On-going job action by Canada’s foreign service officers has caused long delays in processing visa and immigration applications abroad but that might end if the dispute goes to binding arbitration. About 150 officers have walked out of 15 of the busiest processing centres including Beijing, New Delhi, Mexico City and London.
An arbiter will hear arguments on August 22 and consider whether the government has been bargaining in bad faith as the union alleges. If so, he or she would then order the government to adjust its position and would send the two sides back to the bargaining table or might sent them to binding arbitration. A decision would likely come quickly after the hearing.
Diplomats could suspend strike action
If the dispute does go to binding arbitration there are chances the foreign service officers could suspend their strike action.
The diplomats are demanding parity with other government employees who do work they say is comparable to theirs. “You’ll have economists, lawyers, commerce officers and foreign officers all working side by side on, say, a trade negotiation with Europe or dispute with China for example,” said Colin Robertson, retired senior Canadian diplomat and former president of the Professional Association of Foreign Service Officers.
“The foreign service officer looks and says ‘how come this guy is making significantly more, this woman is making significantly more than I am’ and that’s a legitimate argument.”

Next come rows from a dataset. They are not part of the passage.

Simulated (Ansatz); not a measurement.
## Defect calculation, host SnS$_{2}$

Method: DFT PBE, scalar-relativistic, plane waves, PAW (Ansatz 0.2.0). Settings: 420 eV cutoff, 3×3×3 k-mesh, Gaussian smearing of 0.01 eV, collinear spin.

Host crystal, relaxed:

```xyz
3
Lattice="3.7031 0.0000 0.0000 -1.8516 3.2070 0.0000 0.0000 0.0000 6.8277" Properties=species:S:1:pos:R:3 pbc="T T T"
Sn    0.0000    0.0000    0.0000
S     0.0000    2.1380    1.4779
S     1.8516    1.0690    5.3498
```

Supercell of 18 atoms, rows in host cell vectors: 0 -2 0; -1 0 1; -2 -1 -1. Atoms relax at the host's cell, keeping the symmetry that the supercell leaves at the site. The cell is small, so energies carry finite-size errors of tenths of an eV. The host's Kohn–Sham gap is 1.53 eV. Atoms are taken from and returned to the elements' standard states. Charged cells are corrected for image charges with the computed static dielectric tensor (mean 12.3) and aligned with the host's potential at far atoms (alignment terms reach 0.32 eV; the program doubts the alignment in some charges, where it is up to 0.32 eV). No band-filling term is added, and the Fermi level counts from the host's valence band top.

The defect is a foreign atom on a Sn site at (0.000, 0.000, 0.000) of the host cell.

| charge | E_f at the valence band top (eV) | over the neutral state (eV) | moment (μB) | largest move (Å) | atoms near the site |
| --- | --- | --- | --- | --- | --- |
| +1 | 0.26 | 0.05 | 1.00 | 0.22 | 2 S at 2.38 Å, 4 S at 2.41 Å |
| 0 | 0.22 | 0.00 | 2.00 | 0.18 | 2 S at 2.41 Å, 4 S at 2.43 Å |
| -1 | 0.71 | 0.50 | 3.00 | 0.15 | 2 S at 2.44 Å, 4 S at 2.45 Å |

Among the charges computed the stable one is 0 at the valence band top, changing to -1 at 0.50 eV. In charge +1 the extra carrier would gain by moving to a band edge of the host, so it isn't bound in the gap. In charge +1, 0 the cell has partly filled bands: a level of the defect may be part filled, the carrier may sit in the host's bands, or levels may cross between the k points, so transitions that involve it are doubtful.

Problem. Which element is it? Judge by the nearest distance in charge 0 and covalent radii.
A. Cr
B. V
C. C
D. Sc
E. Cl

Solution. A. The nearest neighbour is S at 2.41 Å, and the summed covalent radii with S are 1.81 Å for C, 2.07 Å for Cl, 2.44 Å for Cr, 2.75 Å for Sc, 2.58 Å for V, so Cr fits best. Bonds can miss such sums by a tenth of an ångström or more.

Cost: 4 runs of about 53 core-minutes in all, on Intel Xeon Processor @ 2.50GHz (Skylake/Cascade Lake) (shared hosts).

The government argues the jobs are not comparable. Robertson says the difference in salary can be as much as $15,000 a year and that, in the past, other public service unions have bargained harder and got better deals than the diplomats’ union and that now it is determined to catch up.
Robertson feels the government may be driving a hard bargain with the diplomats to set the example for several public service unions whose collective agreements expire next year.
Tourism, students, Canada lose
Meanwhile the tourist industry says it stands to lose over a quarter of a million dollars because some visitors were unable to get visas to come to Canada.
Many universities have made provisions for students having difficulty getting or extending their visas. For example, McGill University has extended the date by which students have to arrive in class to September 17 or it has offered to defer their admission to a later term. The Canadian government is encouraging students to apply for visas on line because the process is faster. U.S. citizens may apply for their study permits at the ports of entry and no advance application is required.
Some well qualified immigrants may have changed their plans to come to Canada, suggests Robertson. He says there is stiff competition among western countries which need immigrants and that Canada could find itself on the losing end.
Statement from Citizenship and Immigration Canada: “All visa offices remain open and continue to provide service to clients. Every visa office maintains a core number of staff that have been deemed “essential.” Over 1,000 locally engaged staff continue to work in the visas offices overseas, and CIC has hired additional staff on a temporary basis to help process visas both overseas and in Canada. Moreover, CIC is providing training on an urgent basis so that more staff can process applications, and is requesting that staff work overtime where possible. CIC is also shifting more work to Canada and to overseas offices that have additional capacity…
“To prevent additional delays, applicants can also:
- Submit their temporary visa applications (visitors, students and workers) online.
- Submit their visa applications, documents and fees to Visa Application Centres (VACs).”